Associate Professors at Binghamton University were awarded grant funding to study whether 5G can be used similarly to radar. BingUNews reported that Yu Chen and Xiaohua Li — both faculty members at the Thomas J. Watson College of Engineering and Applied Science’s Department of Electrical and Computer Engineering — have received two grants totaling nearly $600,000.
One grant from the U.S. Air Force Office of Scientific Research’s Dynamic Data and Information Processing program totaling $297,082 will fund the project. Another grant worth $295,282 from the Department of Defense’s Defense University Research Instrumentation Program will enable equipment purchases.
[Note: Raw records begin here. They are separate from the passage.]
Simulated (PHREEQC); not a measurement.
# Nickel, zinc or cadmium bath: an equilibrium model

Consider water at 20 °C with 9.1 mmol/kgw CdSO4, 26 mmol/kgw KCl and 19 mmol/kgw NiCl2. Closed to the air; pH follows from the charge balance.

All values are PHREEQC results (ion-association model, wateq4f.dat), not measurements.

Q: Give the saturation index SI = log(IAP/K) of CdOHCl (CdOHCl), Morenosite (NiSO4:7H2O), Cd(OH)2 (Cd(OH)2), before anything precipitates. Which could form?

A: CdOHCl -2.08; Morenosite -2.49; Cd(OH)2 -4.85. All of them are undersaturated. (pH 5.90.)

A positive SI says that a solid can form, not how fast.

According to BingUNews, the team hopes to build “full-spectrum surveillance.” The research will combine 5G-based sensing technologies with optical cameras for Environmental Resilience Surveillance Edge Service networks. Network security will utilize Environmental Fingerprint-based Consensus Blockchain, authenticating data sources, bookmarking data transactions, and encrypting the data to deter hackers.
Chen spoke about the advanced features of 5G while exploring “security, safety, and robustness. The Air Force has to make sure the system deployed in a battlefield must be secure,” he said. “Enemies always try to compromise your system, steal your information and insert false information to mislead you.”
Chen and Li plan for the technology to work in all weather conditions, both in the day or night. The team will integrate optical cameras and other devices in addition to 5G sensing to accomplish this objective while also assessing the system’s limitations.
Both Associate Professors have performed research over the last decade that will influence the 5G surveillance initiative. “Our system is first of its kind, which I believe can increase the visibility of Binghamton University,” Chen added. “We are pushing the frontier of smart applications for the Air Force and the Department of Defense to protect the interests of our nation.”